Economic Environment in India and SWOT Analysis

Economic environment consists of various macro level factors, which have an association with the means of production and distribution of wealth and affect the country’s business and industry. Various aspects of economic environment affecting business are:
•    economic structure,
•    economic planning,
•    economic policies,
•    economic indices and
•    infrastructural factors.
The three economic structures are capitalist, socialist and mixed economy system. Economic policies like monetary, industrial and fiscal policy creates opportunities for businesses. Economic indices like national income, per capita income and value of exports and imports helps in policy formulation of the nation. In 1991 government of India formulated and implemented the new industrial policy.
The new industrial policy advocated:
•    liberalisation which is freeing the Indian industries from the hassles of licensing system,
•    privatisation which is reducing the role of public sector and
•    globalisation which is encouraging foreign private participation in India’s industrial development.

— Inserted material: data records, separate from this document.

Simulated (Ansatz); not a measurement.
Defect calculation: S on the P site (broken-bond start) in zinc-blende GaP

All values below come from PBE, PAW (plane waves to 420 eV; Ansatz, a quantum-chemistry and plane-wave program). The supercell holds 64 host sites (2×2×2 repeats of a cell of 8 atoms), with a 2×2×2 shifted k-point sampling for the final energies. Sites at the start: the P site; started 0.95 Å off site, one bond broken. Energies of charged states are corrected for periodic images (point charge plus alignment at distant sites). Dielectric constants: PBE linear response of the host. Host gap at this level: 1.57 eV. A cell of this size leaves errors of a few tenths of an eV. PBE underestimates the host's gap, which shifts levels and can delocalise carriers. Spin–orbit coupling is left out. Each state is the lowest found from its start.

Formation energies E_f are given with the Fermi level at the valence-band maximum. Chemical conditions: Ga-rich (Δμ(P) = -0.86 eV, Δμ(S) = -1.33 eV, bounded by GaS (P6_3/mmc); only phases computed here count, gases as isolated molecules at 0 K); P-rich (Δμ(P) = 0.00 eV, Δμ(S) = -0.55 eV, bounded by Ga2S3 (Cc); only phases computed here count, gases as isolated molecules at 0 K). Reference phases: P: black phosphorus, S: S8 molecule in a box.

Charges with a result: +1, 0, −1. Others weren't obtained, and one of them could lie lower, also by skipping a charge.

The major impact on the Indian business and industry are increasing competition, more demanding customers, rapidly changing technological environment, necessity for change, market orientation, etc. SWOT analysis refers to a strategic planning method used to evaluate the strengths, weaknesses/limitations, opportunities and threats involved in a project or a business venture. Strength refers to inherent capacities which an enterprise can use to gain over its competitors, weakness are limitations creating a strategic disadvantage relative to others, opportunities are favorable conditions which help the enterprise to improve its performance and threats are unfavorable conditions which can cause damage or risk to the enterprise.